Taking a Byte Out of Crime
Laptops in cruisers give officers a speedy - and secret - tool to help catch criminals
A motorcyclist here was recently pulled over for speeding. But he went to jail for another reason.
When Lt. Arthur Ryan tapped the biker's license-plate number into his laptop computer, he discovered - in about 15 seconds - that the young man was wanted on a felony warrant for malicious destruction of property.
"Before we had these computers, he would have been given a ticket for the traffic violation and sent on his way," says Lieutenant Ryan, a veteran of the Lowell Police Department. "Because of this technology, I took him in."
The Lowell police force is at the vanguard of a national trend to turn cruisers into cybercars. In some departments, car radios will soon be replaced by the quicker and quieter laptops.
With laptops beside them, police officers can tap into a wealth of state and national crime databases and communicate with each other in secret. "It gives you the tools to do a much better job," Ryan says. "Our crime rate has dropped dramatically the past few years."
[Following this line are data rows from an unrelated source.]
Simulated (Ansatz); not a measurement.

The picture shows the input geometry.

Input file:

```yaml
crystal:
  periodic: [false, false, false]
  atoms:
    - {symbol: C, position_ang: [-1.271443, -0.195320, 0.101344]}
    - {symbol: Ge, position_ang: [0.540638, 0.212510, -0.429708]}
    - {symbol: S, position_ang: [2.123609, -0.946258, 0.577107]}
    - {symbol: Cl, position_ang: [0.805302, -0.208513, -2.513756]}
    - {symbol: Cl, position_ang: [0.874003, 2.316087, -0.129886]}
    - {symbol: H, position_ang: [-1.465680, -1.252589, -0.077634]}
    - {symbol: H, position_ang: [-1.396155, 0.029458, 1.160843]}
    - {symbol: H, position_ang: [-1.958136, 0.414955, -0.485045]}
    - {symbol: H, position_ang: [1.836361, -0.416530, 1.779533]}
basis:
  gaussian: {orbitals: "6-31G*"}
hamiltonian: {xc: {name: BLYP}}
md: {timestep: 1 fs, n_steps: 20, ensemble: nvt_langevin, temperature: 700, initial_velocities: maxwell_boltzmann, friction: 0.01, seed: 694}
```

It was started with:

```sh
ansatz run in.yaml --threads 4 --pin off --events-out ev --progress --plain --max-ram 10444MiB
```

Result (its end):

The seconds saved by using computers not only can make police more efficient, they also provide an added margin of safety, says Jack McDevitt, a criminal justice expert at Northeastern University in Boston.
It doesn't happen often, but police have pulled someone over and been killed "waiting for information that that person was wanted for murder," says Mr. McDevitt. Timing can be "incredibly crucial," he says.
Lowell began installing laptops three years ago with a grant obtained from the US Department of Justice under the Community Oriented Policing (COPs) Programs. Set up in 1994, COPs issues grants for hiring new officers or for redeploying desk officers. It also covers purchasing technology that allows the officer to perform duties more effectively.
Given the options, "overwhelmingly, it's laptops the departments purchase," says COPs spokesman Charles Miller. So far, COPs has issued some $90 million in grants to 619 law-enforcement agencies for laptop purchases.
Lowell - an Industrial Revolution-era mill town of 100,000 - has equipped all 25 of its marked cars and some of its detectives' unmarked cars with the Toshiba laptops and Cerulean software.
IN Ryan's cruiser, it is mounted in front of his older Motorola Dispatch radio. As he drives down Pawtucket Street, past multifamily clapboard houses, Ryan logs on. The screen displays the location of all cruisers currently patrolling this 14-square-mile city. Each car is labeled: C1 for Car One, C15, etc. When an officer checks a vehicle's license plate, that number shows up on the screen next to the cruiser's number. At the moment, four cruisers are checking plate numbers.
"Each car patrols a certain area," Ryan says. "If a car needed backup [in the case that the laptop screen displays a 'stolen car' or 'wanted' message], the rest of us would know where they are."
Ryan's car radio squawks. The dispatcher calls out a domestic-violence alert. Police here still rely on the radio for those kinds of complaints, he says, but others - such as a bank robbery in progress - are only sent out over the laptops. The computer messages are encrypted, preventing criminals from listening in, as they are able to do with police-radio scanners.
Ryan says the technology, combined with an integrated community policing program, has dramatically lowered Lowell's crime rates. From 1995 to 1996, for example, Lowell's violent crime rate fell 33 percent.
Most police departments that have installed laptops report progress in reducing crime.
"Our arrests for wanted on warrants and driving on suspended licenses have increased 100 percent since we instituted this terminal," says Sgt. Larry Howell of the Lake in the Hills, Ill., police force. The town 50 miles northwest of Chicago has one car equipped with a laptop and is installing five others now.
In Florida's Volusia County - a 1,200-square-mile area - the Sheriff's Department has installed 38 laptops in the past three months and will be adding 40 others in the next two months.
As soon as all vehicles are equipped with the laptops, says George Conlon, the department's information systems coordinator, they will go to full dispatch. That means they will no longer use radios; everything will be transmitted via computer.
In addition, Volusia's systems can run gun checks, property checks, and boat checks. It can display maps as well.
"If a deputy types in an address," says Mr. Conlon, "a county map pops up with a pin pointing to the address. He can zoom in and out depending on how far away he is, so he can get there much quicker."
In addition, programs are being developed that can identify people by fingerprints and mug shots. The Lowell Police Department has mug shots on internal computers now, and it expects to have mug shots available to the laptops in cars within the next two years.